We then made a highly recommended stop in the Albuquerque Cays. They are an atoll like area of coral reefs and two small cays south of Providencia and San Andreas. They are also owned by Columbia and a contingent of navy personnel is stationed there and will want to see your zarpe when you arrive. The water is crystal clear and the diving is superb. Check out our blog for some waypoints to get into and out of the reef.
From there it was an overnight run in no wind down to Bocas del Toro in Panama. As you close the coast the mountains in the background become visible and then the coastline itself. The Bocas area is an archipelago of islands surrounding Almirante Bay with two entrances, Bocas del Toro and Bocas del Dragon. Either are good deep water channels but Bocas del Dragon is marked and is the one used by the ship traffic in and out of the bay.
Clearing in to Panama is somewhat convoluted and can vary depending on where you are. In Bocas, you can anchor, fly your yellow flag, and call customs and they will come to you or go into a marina and the marina will call them for you. We did the latter, and where visited by customs, immigration, health, agriculture, and the port captain. Everybody has a charge and then you go to the port captain’s office to get a cruising permit. The totals were in the range of $3-4 hundred dollars. In our experience it was different at each place we went. The government has recently changed the law and it should make the clearing in process less expensive, but it may take some time for the changes to filter down to everyplace. We also tend to try to do everything by the book and sometimes you might save a bit by shortcutting the process if you want. For instance, when we cleared back in from Columbia after going to Cartagena, we might have been able to use our original cruising permit, but technically you are supposed to get a new one for $185.00, so we did. Another change is that in is no longer necessary to get a domestic zarpe for in country travel. The only thing for sure is that policy and rules change constantly.

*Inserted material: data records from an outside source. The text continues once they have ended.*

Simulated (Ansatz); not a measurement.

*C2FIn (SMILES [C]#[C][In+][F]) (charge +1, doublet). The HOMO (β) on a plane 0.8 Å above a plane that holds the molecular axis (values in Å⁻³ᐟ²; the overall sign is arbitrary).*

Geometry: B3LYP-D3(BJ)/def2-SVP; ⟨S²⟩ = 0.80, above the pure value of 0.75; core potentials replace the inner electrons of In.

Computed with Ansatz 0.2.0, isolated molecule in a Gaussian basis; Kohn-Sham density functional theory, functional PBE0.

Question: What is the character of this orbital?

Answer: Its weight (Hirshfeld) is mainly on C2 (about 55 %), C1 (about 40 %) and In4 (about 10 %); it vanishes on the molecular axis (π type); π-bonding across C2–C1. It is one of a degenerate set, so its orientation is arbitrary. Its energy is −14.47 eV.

There are several marinas in the Bocas area, Bocas Yacht Club and Marina, and Marina Carenaro are close to town. Red Frog Marina is part of an upscale resort on Bastiamentos Island some distance away and Agua Dulce is a small marina at the eastern end of Bastiamentos. Bocas town is a funky, eclectic place where the merchants are all Chinese, with surfers, backpackers, the local Indian community and Panamanian vacationers all thrown in. It’s one of those places where you probably can’t find exactly what you’re looking for but if you look hard enough you can find something that will work. You can spend a lot for a fancy dinner but also get a great lunch for less that you would pay to buy the food and fix it yourself.
We spent two or three months cruising the archipelago and really enjoyed the area and people. We primarily used the Cruising Guide to Panama by Eric Bauhaus. It has great charts and is very accurate, although it falls short on the shore side attractions. The vistas with the mountains in the background are unforgettable. One thing you must prepare for to summer over in Panama is the weather. It s very hot and it rains a lot. We never used our watermaker because we caught rain and kept the tanks full. The boat needs good ventilation and lots of fans for comfort. A lot of folks go into the marinas and run their AC units all summer. There is a huge contingent of expat Americans who live there and have places all over the archipelago and stay in touch by VHF radio. All travel is by boat, as there are no roads and all the residences outside of town are off the grid and depend on solar for power and catch rain for water.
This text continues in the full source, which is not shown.